According to a recent Edmunds.com study, through the first three-quarters of 2016 an astounding 32% of all trade-ins toward the purchase of a new vehicle were underwater (negative equity). Edmunds, the leading car information and shopping network, reports that this is a record number. The 32% figure eclipses last year’s 30% number … and more shocking still, those upside down on their trade had an average of $4,832 negative equity at the time of their trade-in!
By trading their used vehicles in for new ones earlier in the cycle (hence, the underwater trade-in), Edmunds says customers don’t seem to mind a financial hit in order to get into a new car. They also state that people like this should consider a lease, where their payments would be lower (average of $428 per month versus $505 in a purchase) and it’ easier (and less financially painful in many circumstances) to make the switch every few years.

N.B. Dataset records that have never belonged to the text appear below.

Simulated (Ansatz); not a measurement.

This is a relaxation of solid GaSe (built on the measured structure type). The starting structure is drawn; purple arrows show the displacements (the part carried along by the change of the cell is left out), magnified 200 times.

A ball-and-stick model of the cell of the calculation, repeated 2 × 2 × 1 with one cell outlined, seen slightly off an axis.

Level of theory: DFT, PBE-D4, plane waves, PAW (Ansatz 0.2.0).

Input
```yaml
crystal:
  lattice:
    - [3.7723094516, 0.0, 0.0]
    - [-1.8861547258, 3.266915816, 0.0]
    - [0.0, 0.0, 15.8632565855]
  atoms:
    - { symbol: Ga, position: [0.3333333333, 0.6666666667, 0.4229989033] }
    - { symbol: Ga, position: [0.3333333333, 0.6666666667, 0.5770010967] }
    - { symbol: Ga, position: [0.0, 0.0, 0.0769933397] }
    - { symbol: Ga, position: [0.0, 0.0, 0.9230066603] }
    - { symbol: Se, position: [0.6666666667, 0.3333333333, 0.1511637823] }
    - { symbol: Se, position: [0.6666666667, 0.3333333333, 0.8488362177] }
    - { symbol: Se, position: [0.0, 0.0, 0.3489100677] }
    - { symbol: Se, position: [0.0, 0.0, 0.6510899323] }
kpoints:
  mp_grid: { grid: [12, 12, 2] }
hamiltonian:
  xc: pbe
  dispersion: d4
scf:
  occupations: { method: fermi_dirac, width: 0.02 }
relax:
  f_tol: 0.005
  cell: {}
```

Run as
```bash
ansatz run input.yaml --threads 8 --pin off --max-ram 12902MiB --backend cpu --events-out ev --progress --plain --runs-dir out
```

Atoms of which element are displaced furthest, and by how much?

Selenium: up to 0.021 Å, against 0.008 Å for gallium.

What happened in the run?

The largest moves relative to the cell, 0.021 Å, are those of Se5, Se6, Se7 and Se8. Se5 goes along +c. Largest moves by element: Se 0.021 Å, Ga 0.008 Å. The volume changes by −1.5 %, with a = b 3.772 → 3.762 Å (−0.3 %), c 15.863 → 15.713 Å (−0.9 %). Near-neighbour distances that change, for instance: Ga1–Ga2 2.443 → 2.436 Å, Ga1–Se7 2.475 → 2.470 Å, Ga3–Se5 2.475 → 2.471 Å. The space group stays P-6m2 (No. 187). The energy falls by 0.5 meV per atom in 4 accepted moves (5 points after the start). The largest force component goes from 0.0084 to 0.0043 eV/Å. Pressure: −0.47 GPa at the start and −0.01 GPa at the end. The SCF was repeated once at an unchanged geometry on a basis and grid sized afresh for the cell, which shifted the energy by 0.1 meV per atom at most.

Underwater on Used Cars, too
Further, the underwater trend is not limited to new-car purchases. Edmunds data shows record negative equity on pre-owned car buys, too. A whopping 25% of all trade-ins toward a used-car purchase in the third quarter had negative equity – an average of $3,635 at the time of their trade.
When you remember that many customers are mostly concerned with their down payments and monthly payments – and that you have special finance opportunities available for customers such as these – their situation is not impossible to overcome. Put them in a vehicle that satisfies all their needs and wants, and they will appreciate you and return to your dealership in the future.